Iron ore

The Chinese steel producer called for a joint cooling of speculation on the raw material market

China’s largest steelmaker Baoshan Iron & Steel (Baosteel) said that iron ore prices have moved away from the fundamentals of the supply and demand situation. This is reported by SteelOrbis.

The company believes that prices for this raw material should return to a more reasonable range. Baosteel has called on the government, the industry association and related businesses to work together to cool speculation in the iron ore market.

By midday on November 21, iron ore futures on the Dalian Commodity Exchange rose by 978.5 yuan per tonne ($137/t).

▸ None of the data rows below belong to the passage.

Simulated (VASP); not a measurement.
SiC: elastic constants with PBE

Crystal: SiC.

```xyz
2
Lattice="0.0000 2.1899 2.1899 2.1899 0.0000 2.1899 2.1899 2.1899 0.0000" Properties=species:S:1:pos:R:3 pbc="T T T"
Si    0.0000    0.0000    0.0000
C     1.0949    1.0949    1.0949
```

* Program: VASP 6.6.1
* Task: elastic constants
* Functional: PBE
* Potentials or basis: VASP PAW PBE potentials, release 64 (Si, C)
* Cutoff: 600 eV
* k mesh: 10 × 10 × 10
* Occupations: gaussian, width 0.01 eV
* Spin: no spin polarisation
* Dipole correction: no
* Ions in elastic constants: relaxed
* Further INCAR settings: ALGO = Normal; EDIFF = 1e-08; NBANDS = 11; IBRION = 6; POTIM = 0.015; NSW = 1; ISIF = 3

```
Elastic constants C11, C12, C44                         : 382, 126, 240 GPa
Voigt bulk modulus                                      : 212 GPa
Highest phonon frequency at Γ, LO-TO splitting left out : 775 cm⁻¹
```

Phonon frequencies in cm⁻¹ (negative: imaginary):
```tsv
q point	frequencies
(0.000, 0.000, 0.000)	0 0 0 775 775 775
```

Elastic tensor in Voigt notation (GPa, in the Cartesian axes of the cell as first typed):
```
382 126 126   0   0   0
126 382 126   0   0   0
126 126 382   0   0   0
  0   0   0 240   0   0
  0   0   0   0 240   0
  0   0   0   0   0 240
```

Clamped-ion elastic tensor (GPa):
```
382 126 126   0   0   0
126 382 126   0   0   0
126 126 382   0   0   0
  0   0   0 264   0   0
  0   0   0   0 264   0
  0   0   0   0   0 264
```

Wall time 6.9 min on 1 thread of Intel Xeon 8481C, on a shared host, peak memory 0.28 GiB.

The day before, on November 20, Reuters reports that January iron ore futures, the most traded on the Dalian Commodity Exchange, ended the day’s trading at 968 yuan ($134.24).

The rise in ore prices at the beginning of the week was driven, in part, by low raw material inventories amid growing demand for stockpiling, higher margins for steelmakers and concerns about supply disruptions.

As GMK Center reported earlier, at the end of last week, iron ore prices continued to hold at 2-year highs. January futures for iron ore, which are the most traded on the Dalian Commodity Exchange, increased by 0.8% compared to the previous week – up to 963.5 yuan/t ($132.96/t) for the period November 10-17.

On the Singapore Exchange, quotes for December futures as of November 17, 2023 increased by 3% compared to the price a week earlier – up to $130.96/t. However, the pace of market recovery has slowed somewhat amid problems in China’s real estate market and corrective measures. Earlier, China’s National Development and Reform Commission (NDRC) reported that iron ore prices are currently unreasonably high. As a result, on November 15, the Dalian Commodity Exchange set a limit on daily trading volumes of iron ore futures at no more than 500 lots for contracts for delivery in January-May 2024.